Today was one of those days that spiralled out of control. And it wasn't a particularly *good* day either.
I was stuck downtown all day because I had an afternoon meeting. I ended up eating terrible food - both in taste and content - that was also stupidly expensive (Note to self: egg salad and smoked salmon? NOT a good combination).
Though the meeting went seemingly went well, it was troubling on a subtle level, which caused me to mentally gnaw at it for the rest of the afternoon.
The movie, Harry Potter, was a highlight though. I'm rarely able to sit still for more than an hour without fidgeting or getting up. That film was over two hours long but it didn't feel like it. I was thoroughly riveted. When it ended, I scrambled for for my watch in disbelief, saying “Already!?” I couldn't believe that the time had passed so quickly! I've read all the books and seen all the films, so I'm already a fan, but I thought that this movie was exceptionally good, beyond the usual 'Harry Potter' effect.
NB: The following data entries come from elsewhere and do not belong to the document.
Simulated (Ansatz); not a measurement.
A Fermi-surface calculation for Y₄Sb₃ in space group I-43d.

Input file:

I went out for a big sushi supper afterward which was fun, but which ruled out any kind of yoga class (I'm hopeful about making it to some classes next week). In the end, I went home and did a half-hour of gentle Hatha Yoga after my food had digested a bit. Whenever I do a practice like this, it doesn't feel genuine; like I carelessly tacked it on to the end of my day. I felt like I was 'getting it over with' and I felt bad about that.
A return to morning practice would easily solve this dilemma, but it's not practical right now. This is a challenge to daily practice: keeping it 'real' when life gets in the way.